This topic describes how to use hash joins in parallel queries in PolarDB.

Prerequisites

The PolarDB cluster version is PolarDB for MySQL 8.0 and the revision version is 8.0.2.1.0 or later.

Use hash joins in parallel queries

  • Statement

    PolarDB allows you to execute only the EXPLAIN FORMAT=TREE statement to check whether hash joins are used.

  • Examples

    In the following example, two tables are created and some data is inserted into the two tables.

    CREATE TABLE t1 (c1 INT, c2 INT);
    CREATE TABLE t2 (c1 INT, c2 INT);
    INSERT INTO t1 VALUES (1,1),(2,2),(3,3),(5,5);
    INSERT INTO t2 VALUES (1,1),(2,2),(3,3),(5,5);

    In the following example, the query plan for joining the preceding two tables is returned.

    EXPLAIN FORMAT=TREE
    
     EXPLAIN
     | -> Gather: 4 worker(s)  (cost=10.60 rows=4)
        -> Inner hash join (t2.c1 = t1.c1)  (cost=0.81 rows=1)
            -> Table scan on t2  (cost=0.09 rows=4)
            -> Hash
                -> Table scan on t1 with 0 parallel partitions  (cost=0.16 rows=1)
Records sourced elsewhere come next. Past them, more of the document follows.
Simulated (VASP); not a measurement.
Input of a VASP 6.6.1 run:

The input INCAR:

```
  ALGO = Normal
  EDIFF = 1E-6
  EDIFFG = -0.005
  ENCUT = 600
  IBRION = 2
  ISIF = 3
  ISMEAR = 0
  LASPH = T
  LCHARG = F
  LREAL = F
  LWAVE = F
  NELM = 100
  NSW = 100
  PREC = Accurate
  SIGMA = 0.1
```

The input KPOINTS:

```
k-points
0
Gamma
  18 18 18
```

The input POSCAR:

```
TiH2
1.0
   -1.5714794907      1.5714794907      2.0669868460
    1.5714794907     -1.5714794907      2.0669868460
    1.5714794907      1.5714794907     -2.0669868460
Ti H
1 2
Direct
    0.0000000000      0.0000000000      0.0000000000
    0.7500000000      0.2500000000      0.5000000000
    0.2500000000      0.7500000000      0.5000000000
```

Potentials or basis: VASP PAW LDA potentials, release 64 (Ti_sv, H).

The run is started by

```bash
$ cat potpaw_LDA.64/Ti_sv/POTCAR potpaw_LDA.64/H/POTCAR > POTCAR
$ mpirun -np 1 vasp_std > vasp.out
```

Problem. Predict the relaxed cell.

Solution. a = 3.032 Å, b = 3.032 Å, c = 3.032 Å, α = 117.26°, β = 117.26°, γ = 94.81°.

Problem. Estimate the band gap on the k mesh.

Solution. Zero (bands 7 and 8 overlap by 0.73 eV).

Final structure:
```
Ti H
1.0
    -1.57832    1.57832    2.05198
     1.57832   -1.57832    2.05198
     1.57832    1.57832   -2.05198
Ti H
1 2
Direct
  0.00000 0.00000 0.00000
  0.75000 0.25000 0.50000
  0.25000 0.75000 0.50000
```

    In the preceding parallel query plan, the degree of parallelism (DOP) of 4 is used. This indicates that PolarDB uses four workers to perform parallel queries. Four workers scan table t1 in parallel. Each worker uses only part of data in table t1 to create a hash table. Then, a JOIN operation is performed between the four hash tables and table t2. A leader gathers the joined results to generate final query results.